Last month we talked about Attorney General Eric Holder’s announcement that the Obama administration was working toward reducing and eliminating draconian sentecing, often caused by mandatory minimum sentences. Especially prevalent with federal drug crimes, nonviolent, first-time offenders are sent to prison for years. For one woman serving time in Waseca, her mother questions why her sentence had to be so long.
Unfortunately, the federal judge who ultimately sentenced her recognized that the then-27-year-old woman was not a threat to the community, but that he had no choice but to sentence her to 15 years in prison. Oddly enough, her live-in boyfriend, the one whose drugs and weapons police found when they raided her apartment, has a shorter sentence because he agreed to testify against his former girlfriend.

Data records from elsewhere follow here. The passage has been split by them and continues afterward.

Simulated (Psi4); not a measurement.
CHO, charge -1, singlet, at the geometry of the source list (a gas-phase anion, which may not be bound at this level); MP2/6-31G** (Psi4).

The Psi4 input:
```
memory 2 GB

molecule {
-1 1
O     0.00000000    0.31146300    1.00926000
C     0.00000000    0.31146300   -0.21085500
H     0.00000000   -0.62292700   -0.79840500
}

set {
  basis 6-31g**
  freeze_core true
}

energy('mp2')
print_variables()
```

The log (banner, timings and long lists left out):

It may be a beacon of hope, but there has been an odd pairing in the Senate recently between liberal Democrats and tea party Republicans who are working to eliminate mandatory minimum sentences. One of the bills currently in the Senate Judiciary Committee would give judges the ability to set aside a mandatory minimum sentence in certain situations. Whether politicians are approaching this topic from a financial perspective or the human one, many family members of incarcerated drug offenders are hoping for change.
Until both houses of Congress can pass some sort of reform, however, anyone accused of a federal drug crime must work hard to have charges dropped or lowered to prevent exceedingly harsh mandatory minimum sentences. If they don’t, they may spend decades in prison.